OGIC: And furthermore

December 27, 2005 by Terry Teachout

Last night I posted links to outstanding recent examples of blogger criticism, struck yet again by how thoroughly some bloggers are outperforming their counterparts in print. Now this morning I discover Tim Hulsey’s fantastic post on Brokeback Mountain that has determined me to see the film. Here’s a clip that gets to the heart of the matter:

For most of the film, Lee seems content to exploit and subvert convention, while subtly teaching his audiences new and more humane ways to experience cinema. In the closing scenes, however, Brokeback Mountain careens into what for most American audiences will be emotional terra incognita, with grief too deep for words or tears. In a way, the film is designed to prepare us for these final moments, when we’re compelled to identify with a form of love that most of us have been conditioned not to take seriously. The film is a plea for empathy, not just in society or politics but in the American cinema as a whole–and it is in this last regard that Brokeback may be most revolutionary.

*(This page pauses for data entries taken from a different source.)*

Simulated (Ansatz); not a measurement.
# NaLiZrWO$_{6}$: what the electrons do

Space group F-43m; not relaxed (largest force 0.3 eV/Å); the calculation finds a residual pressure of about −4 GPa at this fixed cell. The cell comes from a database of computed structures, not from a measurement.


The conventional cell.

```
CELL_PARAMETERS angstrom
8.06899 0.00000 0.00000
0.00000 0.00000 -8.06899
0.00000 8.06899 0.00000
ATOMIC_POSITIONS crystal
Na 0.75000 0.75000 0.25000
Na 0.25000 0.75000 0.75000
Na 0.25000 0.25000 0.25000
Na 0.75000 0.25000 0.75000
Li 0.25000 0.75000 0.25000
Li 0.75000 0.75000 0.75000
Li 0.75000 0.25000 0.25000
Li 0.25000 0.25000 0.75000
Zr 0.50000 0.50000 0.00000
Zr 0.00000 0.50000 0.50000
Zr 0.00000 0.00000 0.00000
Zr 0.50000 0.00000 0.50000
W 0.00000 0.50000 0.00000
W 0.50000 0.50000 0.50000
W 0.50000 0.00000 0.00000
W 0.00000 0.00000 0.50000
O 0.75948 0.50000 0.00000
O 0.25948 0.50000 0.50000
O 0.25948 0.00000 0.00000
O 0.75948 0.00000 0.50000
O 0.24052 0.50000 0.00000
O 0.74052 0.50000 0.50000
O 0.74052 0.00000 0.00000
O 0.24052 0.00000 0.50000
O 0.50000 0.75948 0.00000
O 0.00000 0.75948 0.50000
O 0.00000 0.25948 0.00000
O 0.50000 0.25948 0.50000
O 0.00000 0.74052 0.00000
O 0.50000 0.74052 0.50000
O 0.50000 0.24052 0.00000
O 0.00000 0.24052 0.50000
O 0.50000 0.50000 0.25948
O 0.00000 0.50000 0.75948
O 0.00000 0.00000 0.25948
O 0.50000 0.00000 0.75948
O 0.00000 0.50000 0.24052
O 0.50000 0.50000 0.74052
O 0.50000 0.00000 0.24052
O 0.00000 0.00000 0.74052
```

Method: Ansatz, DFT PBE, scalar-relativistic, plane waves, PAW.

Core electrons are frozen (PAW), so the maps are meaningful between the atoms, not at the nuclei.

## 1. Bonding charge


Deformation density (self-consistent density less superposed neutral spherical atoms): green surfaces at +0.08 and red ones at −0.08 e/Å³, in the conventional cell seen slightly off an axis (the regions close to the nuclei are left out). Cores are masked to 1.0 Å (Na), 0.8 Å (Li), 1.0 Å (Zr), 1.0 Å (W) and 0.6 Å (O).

You should read the whole beautifully written, assiduously contextualized piece. Very little in current newspaper or magazine film criticism is the equal of Tim’s work here or, indeed, the reviews I linked to in the post immediately below. I find rampant blogger triumphalism just as annoying as the next person, but to say that blogs like My Stupid Dog are lapping the print media seems to me to be simply stating the facts.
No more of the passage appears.